Web lists-archives.com

Re: Invalid UTF-8 byte? (was: Re: utf)




On Monday, April 02, 2018 06:43:28 PM Michael Lange wrote:
> On Mon, 2 Apr 2018 08:37:54 -0400
> 
> rhkramer@xxxxxxxxx wrote:
> > A few weeks ago, I was looking for a byte that, in UTF-8, would be a
> > totally invalid byte (not an invalid sequence of bytes).  At the time,
> > I tried some googling, but it looked rather hopeless (maybe it was my
> > googling that was hopeless).
> > 
> > I know that your statement does not imply there is such a byte, but
> > maybe you (or someone else reading this) know(s)?
> > 
> > (The reason I wanted such a byte was to use it as a record separator in
> > a set of text files (that I use as an askSam "workalike" (or
> > "worksimilar") so that I could use msort (which depends on a 1 byte
> > record separator to --separate the records ;-) while sorting.)  (Some
> > of the files already include UTF-8, and, in the future, I anticpate all
> > will be in UTFF-8.)
> 
> maybe you could use the null byte?

Thanks!

Surprisingly (to me), this (and maybe several other of the control characters 
might work--I did a search of one of the files, and there are no null bytes.

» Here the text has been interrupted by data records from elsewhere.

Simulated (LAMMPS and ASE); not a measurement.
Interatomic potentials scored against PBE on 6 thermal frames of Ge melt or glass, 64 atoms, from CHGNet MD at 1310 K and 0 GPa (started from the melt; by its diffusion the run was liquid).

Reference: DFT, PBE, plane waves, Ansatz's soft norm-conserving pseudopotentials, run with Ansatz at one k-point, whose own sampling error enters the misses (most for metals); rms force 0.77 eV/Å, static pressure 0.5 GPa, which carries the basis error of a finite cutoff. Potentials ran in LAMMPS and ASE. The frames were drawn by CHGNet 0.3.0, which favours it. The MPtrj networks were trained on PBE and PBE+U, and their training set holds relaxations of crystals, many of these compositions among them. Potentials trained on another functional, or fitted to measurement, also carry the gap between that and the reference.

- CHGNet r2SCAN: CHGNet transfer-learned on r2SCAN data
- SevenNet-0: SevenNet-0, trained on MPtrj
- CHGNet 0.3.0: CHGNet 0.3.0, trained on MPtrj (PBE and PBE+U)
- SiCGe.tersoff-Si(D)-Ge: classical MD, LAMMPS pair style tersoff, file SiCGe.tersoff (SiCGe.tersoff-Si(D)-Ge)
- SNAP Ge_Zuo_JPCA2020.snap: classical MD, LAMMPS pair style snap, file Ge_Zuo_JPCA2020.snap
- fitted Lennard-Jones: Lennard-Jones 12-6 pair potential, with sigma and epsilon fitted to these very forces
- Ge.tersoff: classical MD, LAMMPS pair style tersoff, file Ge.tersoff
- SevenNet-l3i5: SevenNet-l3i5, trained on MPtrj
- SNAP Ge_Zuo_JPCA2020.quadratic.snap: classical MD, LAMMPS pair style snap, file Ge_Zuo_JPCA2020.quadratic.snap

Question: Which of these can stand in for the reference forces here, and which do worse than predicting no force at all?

Next I'll have to refresh my memory on how to replace the existing From with 
From preceded by the null character, i.e., something like:

Find: \n\nFrom 
Replace with \n\n0x00\nFrom

I'll probably look into doing that with something like Awk or Perl.  I'll have 
to review how to represent hex 00 in the Awk or Perl statement.

(I didn't check to see if any 0xff bytes are present in the file, I suspect 
there aren't, and I could use that as well.